Colorado cities rebel: Boulder declares itself a sanctuary city, Fort Collins sends climate-change letter to Trump
Today’s news from around the state, Jan. 4, 2017
Defying Donald Trump, Boulder has declared itself a sanctuary city. “It was a largely symbolic gesture, as Boulder already acts as other self-proclaimed sanctuary cities do — that is, it refuses to comply with federal authorities by questioning, detaining or turning over people on the basis of immigration status,” reports The Boulder Daily Camera. “We are sending a message of reassurance to people,” Mayor Suzanne Jones said.
2016 was the second-warmest year on record for the city of Fort Collins, The Coloradoan reports today. And meanwhile, the city of Fort Collins sent a letter to Donald Trump about climate change. Mayor Wade Troxell’s letter, which the paper reports was written with council members, states, “it makes financial, social and environmental sense for us to increase our energy efficiency, diversify our energy portfolio for resilience, reduce waste, capitalize on valuable discarded resources for a circular economy and expand multi-modal transportation options for our workforce and community.”

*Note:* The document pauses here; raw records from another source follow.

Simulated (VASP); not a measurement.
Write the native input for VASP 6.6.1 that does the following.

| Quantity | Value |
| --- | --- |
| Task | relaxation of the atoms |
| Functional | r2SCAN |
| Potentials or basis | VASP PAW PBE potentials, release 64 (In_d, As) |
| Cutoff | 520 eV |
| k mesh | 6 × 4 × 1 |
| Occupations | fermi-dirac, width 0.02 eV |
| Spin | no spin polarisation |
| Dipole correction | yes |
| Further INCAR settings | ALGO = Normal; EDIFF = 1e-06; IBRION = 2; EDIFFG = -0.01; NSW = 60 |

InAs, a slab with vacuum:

There have been fighting words in Weld County, and now a lawsuit might come of them. The Greeley Tribune reports today how Weld County Commissioner Sean Conway “filed a notice of claim against his fellow commissioners alleging retaliation and defamation after he said he publicly exposed their violations of Colorado’s open meetings laws and questioned their use of county funds at an emergency training last summer, among other wrongdoings.” The paper reports Conway’s attorney, Jill Gookin of Loveland, “filed the notice of claim with Weld County Attorney Bruce Barker on Tuesday — the day before the commissioners are set to appoint commissioner oversight for county departments and elect a chairperson for the year.”
Here’s the money quote from County Commissioner Conway in the paper:
“They are so blinded right now by their anger and rage at me personally for calling them out publicly that they can’t look at this thing objectively. My hope in moving forward is they’ll start to see maybe we need to step back.”
“How do you defend people like that?” That’s a common question public defenders get. But these low-paid legal warriors do it because they are drawn to the mission not the money, as reported by The Glenwood Springs Post-Independent today. “It’s people who really want to do this kind of work. And some people really just love the rush of being a litigator,” Tina Fang, head of the Glenwood Springs Office of the Public Defender, which covers the 9th Judicial District, which includes Garfield, Pitkin and Rio Blanco counties, told the local paper. “Being in a public defender’s office as a lawyer is just about the best way you can go about getting into court litigating.”
The Longmont Times-Call today reports a handful of swastikas carved into a playground and noticed by a lawmaker have been removed. “Police also have been assigned to follow up on the report to determine when the swastikas were carved and by whom,” the paper reports.
Today’s front page of The Grand Junction Daily Sentinel mixes national headlines with local stories. “GOP makes about face in gutting ethics office” and “Ford keeping jobs in US, after Trump tweet” round out the national news while a plan to save water makes the local cut. A “move to pay those in the agricultural community to not plant a portion of their crops is the first time an experiment of its kind has been done in the Grand Valley, and it’s one that could change the way water providers operate in the future to conserve precious resources during drought,” the paper reports.
With the headline “Springs moves against Ark Valley District,” The Pueblo Chieftain brings news that Colorado Springs is “opposing an Arkansas River water district’s request to join a lawsuit that seeks to stop the city from discharging pollutants into Fountain Creek and other tributaries of the river.”
In a classic Colorado headline, a ski area might buy a barn, reports Steamboat Today.
The Loveland Reporter-Herald reports a drawn-out lawsuit involving a Loveland Police Department detective might come to a close. “The lawsuit, initially filed in November 2009, was brought forward by plaintiff Jeremy C. Myers, who sued Koopman and others for allegedly violating his constitutional rights when investigators searched his property near the old sugar factory on North Madison Avenue in September 2007 and arrested him on suspicion of making methamphetamine — the charges were dropped two months later, when the “drugs” found at the site turned out to be sugar products,” the paper reports.
La Plata County is developing regulations for a drone the county bought. “The county must approve regulations before the drones can be used in an official capacity,” reports The Durango Herald. “But because each mission will be different, the draft policy does not account for some situational concerns. An open house to gather public comment on the draft policy is set for next week. For example, as it’s drafted, the policy recognizes that residents’ privacy is paramount and that all missions will comply with relevant privacy laws and regulations, but privacy parameters and data collection methodology will be set project by project.”
The Cañon City Daily Record has the grimmest front page of them all today. “Body found in ditch,” reads a headline above the fold, while “Dive team finds teen’s body in pond,” reads a headline below it.
Republican lawmakers are mulling reforms to the state’s Taxpayer’s Bill of Rights, reports The Gazette in Colorado Springs, the city that birthed the controversial constitutional amendment that restricts state spending.